Plato, Republic VII, 540

Redfield, James

Ideally, once we recognize the central question in our lives, we will have a guiding thought or an intuition about how to answer it. We find ourselves with a mental image that would suggest going somewhere, taking some action, saying something to a stranger. Again, ideally, if we follow the intuition, coincidences will occur to give us information pertaining to our question. This synchronicity leads us further down our life path ... and, in turn, to a new question.

James Redfield, The Secret of Shambhala, p. 91

Shah, Idries

Sufian said:

’The wisdom which is invisible but which sustains is a hundred times better than the appearance of wisdom, for that has itself to be sustained.’
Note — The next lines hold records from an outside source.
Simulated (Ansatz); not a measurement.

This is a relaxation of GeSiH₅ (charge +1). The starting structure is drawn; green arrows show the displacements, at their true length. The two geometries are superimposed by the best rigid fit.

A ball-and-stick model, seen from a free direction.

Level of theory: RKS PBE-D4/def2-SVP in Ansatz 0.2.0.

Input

Idries Shah Thinkers of the East, p. 143

Soutar, William

...In religion too – argumentation is a waste of time: you cannot argue anyone into belief – just as you cannot demonstrate that a poem is a poem: in each instance you must feel that your own experience has been illuminated and made a truth. The intellect must share in the illumination but the actual recognition of truth is not an intellectual process.

William Soutar Diaries of a Dying Man

van der Post, Laurens

The nose is to the animal what the intuition is to the spirit of men; it is the organ which enables the animal to detect what is far away and would otherwise be hidden. We say of a man who has good hunches in his profession that he has a good nose for it'.

Laurens van der Post, The Heart of the Hunter, p. 172

Vaughan, Frances

Time after time it appears that major human achievements involve intuitive leaps of imagination. It is the intuitive, holistic, pattern-perception faculties associated with the right hemisphere of the brain that break through existing formulations of truth and expand the body of knowledge. The stabilization of intuitive insights, and their usefulness to humanity, are subsequently determined by careful, logical examination and validation, but the original vision or insight is intuitive.

Frances E. Vaughan, Awakening Intuition, p. 153

Whyte, David

Human beings have an intuitive capacity and knowledge (what the romantic poets called sensibility) that somewhere at the center of life is something ineffably and unalterably right and good, and that this 'rightness' can be discovered through artistic and spiritual explorations that have been honored by all the great perennial religious traditions.

David Whyte, The Heart Aroused: Poetry and the Preservation of the Soul in Corporate America, p. 293

Wickes, Frances

To the rationally minded the mental processes of the intuitive appear to work backwards. His conclusions are reached before his premises.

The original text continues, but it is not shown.